Adopted for SLA research, linguistic distance measures allow us to investigate L1 typological effects on broad outcomes, like L2 proficiency, and appreciate the relative contribution of different subdomains and features (lexical, phonological, morphological) to such outcomes. For instance, Schepens et al. (2020) show that when considering phonological distance, sub-categorical properties (i.e. phonological features) are stronger predictors of Ln proficiency scores than sound categories. Additionally, they showed that a combination of measures of lexical, morphological, and phonological distance is necessary to explain the variance in the proficiency scores. It is an open empirical question if similar effects of linguistic distance can be obtained for the acquisition of individual features or whether linguistic distance effects can only be detected on broad outcomes.

In this study we investigated the L2 English article. Articles are amongst the more difficult morphemes for L2 acquisition (DeKeyser, 2007) and show strong crosslinguistic influence (Ionin and Montrul, 2010; Murakami and Alexopoulou, 2016) in that the availability of an article in the L1 facilitates article acquisition in L2. However, while the effect of L1 type in terms of presence/absence of an article is clearly established, it is not possible at present to evaluate variation within each type of language; for example, among the article-less L1s, it is not known if Korean or Japanese learners might find L2 English articles more challenging than Russian learners; similarly, within L1s which have articles, it is not clear, for example, if Arab learners might be less accurate than French or German learners of English. The descriptive data in Murakami (2016) presented in Figure 3 suggest some differences within each type of L1: for example, Japanese and Korean learners appear to have lower accuracy than Russians and Turkish learners at lower levels of proficiency; similarly, Spanish learners appear to have lower accuracy than German and French learners. However, it is not clear in Murakami and Alexopoulou (2016) what the effect of linguistic distance might be, if any.

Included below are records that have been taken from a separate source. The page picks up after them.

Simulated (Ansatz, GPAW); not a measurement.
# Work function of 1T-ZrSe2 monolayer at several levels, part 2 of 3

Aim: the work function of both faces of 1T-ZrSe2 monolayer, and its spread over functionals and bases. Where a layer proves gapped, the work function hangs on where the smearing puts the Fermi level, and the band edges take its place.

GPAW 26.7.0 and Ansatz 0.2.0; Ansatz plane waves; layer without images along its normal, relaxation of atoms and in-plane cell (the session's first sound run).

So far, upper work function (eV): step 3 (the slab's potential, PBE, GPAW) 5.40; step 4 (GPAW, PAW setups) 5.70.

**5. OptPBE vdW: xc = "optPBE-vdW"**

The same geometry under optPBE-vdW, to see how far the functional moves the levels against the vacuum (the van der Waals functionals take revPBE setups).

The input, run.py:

Another aspect motivating the choice of the definite article is that, in comparison to other L2 morphemes, it is relatively straightforward to ascertain if a language (L1) has a definite article or not. By contrast, verbal morphemes tend to conflate agreement, tense, and aspect features in English making the correspondence between congruent items often less straightforward crosslinguistically. Nevertheless, languages lacking a definite article may have an indefinite article or a numeral which can be considered as congruent with the indefinite article (Dryer, 2013). The classification of languages could, therefore, be based on the definite article only or on both articles. Current syntactic accounts suggest that only the definite article is relevant for language classification, since it is the definite article that is associated with a distinct functional projection, the Determiner Phrase (DP) (Alexiadou et al., 2007). Lack of a DP predicts the use of bare nouns as arguments, for both definite and indefinite nominals and irrespective of whether a language has an indefinite article or numeral. Syntactic accounts, therefore, predict that learners from L1s lacking a DP will show high omission rates for both articles, definite and indefinite, even when the L1 has an indefinite article or numeral, because it is the absence of a DP that predicts bare nouns in argument positions. This prediction has been empirically confirmed (Ionin and Montrul, 2010). However, it is important to examine whether the absence of a definite article influences the acquisition of the indefinite article for a larger sample of languages and compare with possible linguistic distance effects.

III The current study

The goal of the present study is to examine further the role of L1–L2 typological similarity in crosslinguistic influence focusing on the acquisition of the articles in L2 English. Our research questions are summarized below:

Research question 1: Is learner accuracy in the use of the L2 English definite and indefinite articles linked to:

(a) the availability of a congruent item in the L1 (i.e. definite and indefinite articles)?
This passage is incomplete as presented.